Juett v. Marksberry

Affirming.

Prior to March 26, 1920, appellant, K. A. Juett, and appellee, John Marksberry, were engaged in business as partners in Williamstown, Kentucky. On that date appellant purchased appellee's interest in the business under terms which were reduced to writing and signed. The writing contained the following two paragraphs:

"It is further agreed that the said John Marksberry shall not engage in the business of selling automobiles, tires or other accessories or the sale of farming implements, or operate autos for hire or do *Page 255 any of the things heretofore done by the said partnership business, either as agent for another person or persons, firm or company, either in Grant, Pendleton or Owen counties, for a period of five years from the making of this contract, and that a violation of this provision or stipulation, in any way, in letter or spirit, directly or indirectly, shall be the cause for payment to the said Kenneth A. Juett, or to his heirs or assigns or representatives, the sum of $500.00.

"In addition to the consideration heretofore mentioned, and for the good will of the said John Marksberry, the said John Marksberry shall also be paid the sum of $500.00, which shall become the property and money of the said John Marksberry individually and free from the claims of the partnership firm."

Within five years thereafter appellee, in competition with appellant, entered the same business in Williamstown, and appellant instituted this action to recover $2,000.00 in damages for his violation of the provisions, supra, of the contract by so doing. The trial court sustained appellee's demurrer to appellant's petition in so far as it undertook to recover more than $500.00, but overruled the demurrer to that extent. Amendments were offered and filed, and, on subsequent demurrers interposed, the trial court ruled as upon the first. Appellee answered, confessing that in violation of his agreement not to do so he had again entered the business in question, and confessing that under the terms of the contract,supra, he was indebted to appellant in the sum of $500.00. The court thereupon entered judgment in favor of appellant for $500.00, to which he excepted. He has prosecuted this appeal.

The correctness of the trial court's judgment that under the contract, supra, appellee is liable to appellant for $500.00 because of his violation of the contract not to engage in the same business again in Williamstown within five years is conceded and need not be discussed.
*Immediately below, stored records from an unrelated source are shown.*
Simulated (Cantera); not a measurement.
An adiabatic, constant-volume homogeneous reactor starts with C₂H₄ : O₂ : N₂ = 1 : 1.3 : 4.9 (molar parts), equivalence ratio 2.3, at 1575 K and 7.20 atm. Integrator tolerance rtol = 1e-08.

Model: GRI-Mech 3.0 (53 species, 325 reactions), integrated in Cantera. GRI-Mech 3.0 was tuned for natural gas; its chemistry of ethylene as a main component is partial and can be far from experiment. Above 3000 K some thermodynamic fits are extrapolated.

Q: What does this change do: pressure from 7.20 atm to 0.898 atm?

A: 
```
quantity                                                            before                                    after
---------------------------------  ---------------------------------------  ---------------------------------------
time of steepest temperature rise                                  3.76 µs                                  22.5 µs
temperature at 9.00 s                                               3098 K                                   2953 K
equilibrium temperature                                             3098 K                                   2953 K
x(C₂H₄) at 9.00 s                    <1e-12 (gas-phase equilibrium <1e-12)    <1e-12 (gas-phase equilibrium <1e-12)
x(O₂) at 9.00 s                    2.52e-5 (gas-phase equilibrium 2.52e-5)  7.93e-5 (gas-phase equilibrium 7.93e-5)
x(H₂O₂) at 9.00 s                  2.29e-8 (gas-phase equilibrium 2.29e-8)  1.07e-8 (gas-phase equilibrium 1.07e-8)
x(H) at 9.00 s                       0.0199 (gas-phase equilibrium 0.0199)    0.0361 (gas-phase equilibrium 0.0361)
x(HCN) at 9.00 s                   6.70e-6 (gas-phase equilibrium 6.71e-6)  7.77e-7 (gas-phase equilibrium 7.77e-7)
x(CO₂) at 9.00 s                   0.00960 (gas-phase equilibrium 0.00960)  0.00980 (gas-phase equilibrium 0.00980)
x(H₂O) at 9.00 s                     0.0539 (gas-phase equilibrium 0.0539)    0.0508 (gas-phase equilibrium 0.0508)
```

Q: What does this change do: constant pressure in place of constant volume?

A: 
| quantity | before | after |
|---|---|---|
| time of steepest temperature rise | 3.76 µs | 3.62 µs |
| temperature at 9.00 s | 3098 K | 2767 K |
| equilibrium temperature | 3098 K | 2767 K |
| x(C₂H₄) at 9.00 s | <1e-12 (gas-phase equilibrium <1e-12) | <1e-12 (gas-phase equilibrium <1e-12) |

It is contended for appellant that the second paragraph quoted above is separable from the first and that by again entering the same business appellee has violated not only his agreement not to do so, embodied in the first paragraph above, for which $500.00 was agreed upon as liquidated damages, but also the contract by which he sold his "good will" for which he is answerable in damages. *Page 256

From the language the parties used to express their intention with reference to appellee's again engaging in the same business, it is obvious that appellee agreed that he would not again engage in the same business in Williamstown, Kentucky, within the next five years without paying to appellant $500.00, and appellant agreed that appellee might within the five years again engage in the same business in Williamstown, Kentucky, by paying to him the sum of $500.00. Therefore, can it be held, as is insisted by appellant, that the parties intended by the second paragraph quoted above if appellee did again engage in the same business in Williamstown, Kentucky, within five years he would be liable not only for the $500.00 but also for a violation of the contract by which he sold his interest in the firm's good will to appellant and for whatever damages might ensue? That construction can not be placed upon the second clause in view of the unambiguous and express agreement between the parties embodied in the first that appellee might engage in the same business again in Williamstown within five years by paying $500.00. The two propositions are not separable. When the two clauses are read together, it becomes manifest that appellee's interest in the good will of the business was valued by them at $500.00. Appellant, who succeeded to the partnership business, likewise succeeded to its good will. When they provided that appellee might engage in the same business in the same town by paying to appellant $500.00, they certainly contemplated all the damages that would accrue to appellant by his so doing. Whatever effect his so doing might have upon the "good will" for which he was paid $500.00, regardless of what the parties understood that term to mean as they used it in the second paragraph above, must have been in the contemplation of the parties when they agreed that he might do so by paying $500.00.

The judgment entered conforms to our opinion herein expressed. The judgment, therefore, is affirmed.